Just a few decades later, Woodward Avenue was the epicenter of American car culture. As described in this interactive feature from WTTW, Henry Ford opened a series of progressively larger factories on and around Woodward Avenue. In time, other car manufacturers followed. “Detroit had become a national hub for the automotive and auxiliary industries, and Woodward Avenue had become its Main Street.”

In 1909, a mile-long stretch of Woodward became the first American road paved with concrete. A few years later it became part of Michigan’s new state highway system. By 1916, all 27 miles of Woodward Avenue—from Detroit to Pontiac—had been paved.

Even a century later, what came next will sound familiar.

To coordinate all the new cars, Woodward Avenue became the site of the country’s first crow’s nest traffic tower in 1917 and, in 1920, the world’s first four-way, tri-color stoplight.
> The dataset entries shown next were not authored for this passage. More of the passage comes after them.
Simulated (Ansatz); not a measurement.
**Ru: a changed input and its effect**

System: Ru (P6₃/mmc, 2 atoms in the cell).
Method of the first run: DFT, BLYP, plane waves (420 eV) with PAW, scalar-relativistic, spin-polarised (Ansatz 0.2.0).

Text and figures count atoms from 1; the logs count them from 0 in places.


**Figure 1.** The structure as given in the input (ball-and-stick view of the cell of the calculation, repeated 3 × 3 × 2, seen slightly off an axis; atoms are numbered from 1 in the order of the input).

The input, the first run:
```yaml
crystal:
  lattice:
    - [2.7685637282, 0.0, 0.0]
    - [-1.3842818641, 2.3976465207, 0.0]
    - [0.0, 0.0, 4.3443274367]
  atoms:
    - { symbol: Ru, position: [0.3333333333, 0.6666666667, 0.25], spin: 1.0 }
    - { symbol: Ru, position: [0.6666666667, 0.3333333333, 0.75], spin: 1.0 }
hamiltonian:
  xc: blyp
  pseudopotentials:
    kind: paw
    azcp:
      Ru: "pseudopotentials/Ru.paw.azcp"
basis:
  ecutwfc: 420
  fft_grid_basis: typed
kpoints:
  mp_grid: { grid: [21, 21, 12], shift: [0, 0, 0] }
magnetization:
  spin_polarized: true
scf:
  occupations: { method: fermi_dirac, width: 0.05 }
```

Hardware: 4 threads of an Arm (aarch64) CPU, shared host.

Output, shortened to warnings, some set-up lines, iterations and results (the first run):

To deal with the rising number of pedestrian deaths, especially children, car companies redefined streets as places first and foremost for cars: “Previously normal walking habits needed to be recast as reckless and backwards,” says WTTW. So automakers invented the crime of jaywalking. People who treated the streets as what they’d always been—public spaces—were branded as hicks (“jays”) who didn’t understand the modern city. More than a thousand schoolchildren in Detroit witnessed the public trial of a 12-year-old boy accused of jaywalking.

 
Woodward Avenue in Detroit. Image source.

Woodward Avenue in Detroit. Image source.

 

To deal with congestion, the road was widened from four lanes to eight, which meant razing trees and demolishing buildings. Churches were cut in half. But widening Woodward Avenue into a modern “super highway” didn’t work out the way the project’s boosters (or the Detroit taxpayers) planned. The suburbs grew while the city itself hollowed out, and Woodward Avenue in Detroit began to crumble.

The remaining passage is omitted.